Beats is adding a sixth color to its woven USB-C cable lineup: Power Pink, available to order starting July 8 from Apple.com and Apple Stores, with Target availability beginning July 12. USB-C has shifted from a purely technical specification into a style category, one Apple is successfully monetizing at $18.99 to $29.99 per cable.
Three Power Pink variants are available:
- USB-C to USB-C (1.5 m / 5 ft) supporting charging up to 60W, priced at $18.99
- USB-C to USB-C (3 m / 10 ft) supporting charging up to 240W, priced at $29.99
- USB-A to USB-C (1.5 m / 5 ft) supporting charging up to 15W on select iPhone and iPad models, priced at $18.99
All three support USB 2.0 data speeds and feature a woven design for durability. The cables join Bolt Black, Surge Stone, Nitro Navy, and Rapid Red, four colors released earlier in 2026 in 3-meter USB-C to USB-C configurations, as part of Beats’ expanding woven cable palette that launched in April 2025.

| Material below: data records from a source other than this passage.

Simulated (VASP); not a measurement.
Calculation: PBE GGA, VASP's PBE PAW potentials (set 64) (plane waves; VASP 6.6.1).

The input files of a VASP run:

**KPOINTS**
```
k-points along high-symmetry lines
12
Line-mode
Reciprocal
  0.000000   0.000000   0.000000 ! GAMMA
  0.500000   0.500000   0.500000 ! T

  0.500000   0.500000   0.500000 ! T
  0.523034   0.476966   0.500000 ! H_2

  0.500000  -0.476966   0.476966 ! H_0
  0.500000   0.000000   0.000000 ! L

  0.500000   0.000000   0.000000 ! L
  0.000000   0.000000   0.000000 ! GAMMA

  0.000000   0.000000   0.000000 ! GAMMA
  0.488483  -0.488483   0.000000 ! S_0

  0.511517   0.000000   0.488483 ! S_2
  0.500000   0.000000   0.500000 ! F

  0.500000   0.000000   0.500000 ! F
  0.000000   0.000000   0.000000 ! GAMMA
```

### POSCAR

The Power Pink launch shows how Apple has turned a commodity accessory into a coordinated system play. With iPhone, iPad, MacBook, and Beats products all shipping with USB-C, the cable itself is now a visible design element. A user with a Power Pink iPhone can match their charging cable to their device, deepening the psychological and aesthetic attachment to Apple’s ecosystem. The pricing works because the premium is modest, $18.99 for a 1.5-meter cable is only marginally higher than generic alternatives, while the brand positioning and woven construction justify the cost.
This expansion is part of a larger Beats accessory strategy. Since Apple acquired Beats in 2014, the brand has gradually extended beyond audio equipment into adjacent categories. The woven cable line launched in 2025, and Power Pink suggests that strategy is working and will likely continue. Accessories face less direct competition than Beats’ core headphone products and enjoy higher margins.
However, Beats’ color palette makes cables more visually distinctive while doing nothing to solve USB-C’s underlying problem: the lack of visual consistency around wattage and protocol support. A user shopping for a USB-C cable cannot tell by looking whether it supports 15W, 60W, or 240W charging, or whether it carries a Thunderbolt connection. Beats’ woven design and color options are genuine improvements over flimsy plastic cables, but they obscure rather than clarify the technical trade-offs. The Power Pink cable is prettier, not more informative.